I want to expand on this, in case anyone wants to offer a more broader solution.
The main issue is that we need to be able to know if someone has visited site 1 when they visit our site (site 2).
Now, if they are linked directly from site1 then we can tell, easily, but as far as I know, only third party cookies can be used to know if someone visited site 1 at some point in the past, then visited site2, correct?
You can’t read cookies set by other domains due to the Same Origin Policy. If a browser receives a cookie from foo.com, it will only return it to foo.com. This applies even if bar.com references an image on foo.com, and that image includes a cookie header.
This extends to Javascript; JS running on a foo.com page can only read cookies that were set by foo.com.
But to accomplish your specific task, you can do something like this:
Foo.com (their site) includes a reference to a 1px image hosted on bar.com (your site.) That image sends a cookie that holds a value saying they visited foo.com.
When the user goes to bar.com, you will get the cookie back, indicating that they have visited foo.com.
Right, but how exactly do we accomplish this? We need to set a cookie, so it can’t just be an image linked from our servers. It has to be some content that includes javascript to set the cookie, right?
No, cookies are typically set via HTTP headers accompanying the resource. Javascript is actually a fairly unusual way to set cookies and can’t be relied upon for non-browser HTTP clients.
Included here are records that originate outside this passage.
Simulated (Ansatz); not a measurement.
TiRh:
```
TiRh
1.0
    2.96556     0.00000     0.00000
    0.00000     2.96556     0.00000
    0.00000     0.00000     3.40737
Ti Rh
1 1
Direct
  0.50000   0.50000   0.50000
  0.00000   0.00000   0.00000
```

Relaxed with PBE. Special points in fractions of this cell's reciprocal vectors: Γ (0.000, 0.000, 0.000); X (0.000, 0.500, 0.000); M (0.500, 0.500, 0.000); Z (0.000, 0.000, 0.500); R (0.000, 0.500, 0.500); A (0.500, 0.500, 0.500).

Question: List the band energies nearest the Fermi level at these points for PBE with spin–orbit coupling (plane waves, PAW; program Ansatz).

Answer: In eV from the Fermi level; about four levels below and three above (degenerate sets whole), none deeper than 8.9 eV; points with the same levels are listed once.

As for how to accomplish this, it will depend somewhat on your web server configuration. Here’s an example of a simple CGI script in Perl that will send a cookie header with an image:
#!/usr/bin/perl
use strict;
use warnings;
use CGI;
use CGI::Cookie;
my $cook = CGI::Cookie->new( -name => 'visited_foocom', -value => 'yes' );
my $q = CGI->new;
print $q->header( -type => 'image/gif', -cookie => $cook );
open my $fh, '<', "pixel.gif" or die $!;
print <$fh>;
ETA: Another way to do this might be to send a cookie header along with a redirect to an image file. I don’t remember offhand if browsers will permit cookie headers accompanying a redirect, though.